It is, sadly - but not surprisingly - true!!
If you go to Google News and search "floods India", of the more than 5,000 links, only 4-5 are from Indian media. The figure is only indicative of the focus... even search on the websites of Indian MSM, the figures are telling...
Apparently, the media - and people - around the world are more aware and concerned about the Indian flood situation - which according to UN has affected close to 35-40mn people, has damaged or destroyed 1.28mn homes across 260mn hectares in more than 200 flood-affected districts, and is one of the worst flood disaster in recent history. UP, Bihar, Assam and Orissa are the worst impacted accounting for almost 24mn affected people (including 3mn children).
An article in New York Times reports:
- "The monsoon rains in India are a democratic force. When the skies open, the water pours on the homes of rich and poor alike. But after the deluge, the poor always suffer most.
....But for survivors, the real endurance test is just beginning. With crops destroyed and fields bloated with water, there will be no agricultural work for millions of landless laborers here for months, leaving them to rely on the sporadic support of aid agencies and government relief organizations.
...there are gradations within this poverty, and subclasses of richer and poorer.

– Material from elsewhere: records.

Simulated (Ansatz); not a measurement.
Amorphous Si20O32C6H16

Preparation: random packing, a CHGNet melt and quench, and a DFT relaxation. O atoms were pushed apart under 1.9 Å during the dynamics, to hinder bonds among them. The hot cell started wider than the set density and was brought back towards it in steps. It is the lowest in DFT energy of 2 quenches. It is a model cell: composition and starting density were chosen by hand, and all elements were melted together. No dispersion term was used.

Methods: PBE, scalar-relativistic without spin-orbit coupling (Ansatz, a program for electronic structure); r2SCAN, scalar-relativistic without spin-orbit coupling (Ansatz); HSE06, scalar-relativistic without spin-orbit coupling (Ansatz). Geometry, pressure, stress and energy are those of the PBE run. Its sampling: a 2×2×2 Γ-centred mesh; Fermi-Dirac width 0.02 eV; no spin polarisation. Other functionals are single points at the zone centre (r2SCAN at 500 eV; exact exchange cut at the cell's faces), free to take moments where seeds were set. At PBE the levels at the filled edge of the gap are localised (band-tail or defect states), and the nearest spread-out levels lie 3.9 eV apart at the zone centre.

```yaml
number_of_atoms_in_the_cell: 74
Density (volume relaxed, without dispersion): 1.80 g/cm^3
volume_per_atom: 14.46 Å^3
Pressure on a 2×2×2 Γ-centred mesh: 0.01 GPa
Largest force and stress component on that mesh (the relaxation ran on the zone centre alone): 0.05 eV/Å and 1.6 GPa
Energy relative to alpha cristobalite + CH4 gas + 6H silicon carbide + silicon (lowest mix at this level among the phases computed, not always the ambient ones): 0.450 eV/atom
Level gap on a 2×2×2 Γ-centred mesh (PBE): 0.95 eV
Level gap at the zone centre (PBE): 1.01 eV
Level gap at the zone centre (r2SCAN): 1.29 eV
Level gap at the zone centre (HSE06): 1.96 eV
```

The flood waters began receding in mid-August, replaced by a stinking, stagnant sludge, but villages remained cut off, and many of those houses that have re-emerged are uninhabitable. Hundreds of thousands of people are sheltered beneath bed sheets along raised highways, just inches away from the traffic, which grinds past, splattering them with mud. Life cannot yet begin again for most.... those with the least to lose had lost the most...."
...the article goes on to say:
- "At a national level, the plight of these flood victims arouses little compassion. In early August, when the United Nations declared the floods the worst in living memory, the miserable condition of the 31 million people affected in India was covered internationally but was neither front-page news in New Delhi newspapers nor featured on national news channels. Instead, bulletins were dominated by the sentencing of a Bollywood star to jail.
Such apathy is not unusual. Newspapers in India often neglect the suffering of the rural poor, more preoccupied with the triumphs of the emerging India than with the familiar stories of extreme hardship experienced by hundreds of millions of Indians living on the land."
In Prime Minister Manmohan Singh's 15th August Independence Day speech, this was the only mention about "floods":
- "I urge states to look upon water as a national asset and work to resolve inter-state disputes over water sharing with an attitude of give and take. It is only through a cooperative approach that lasting solutions can be found to recurring problems, like floods and drought. We should work together to prevent the destruction caused by the ravages of nature, like floods."
Needless to say that all the images in this post are not from India media!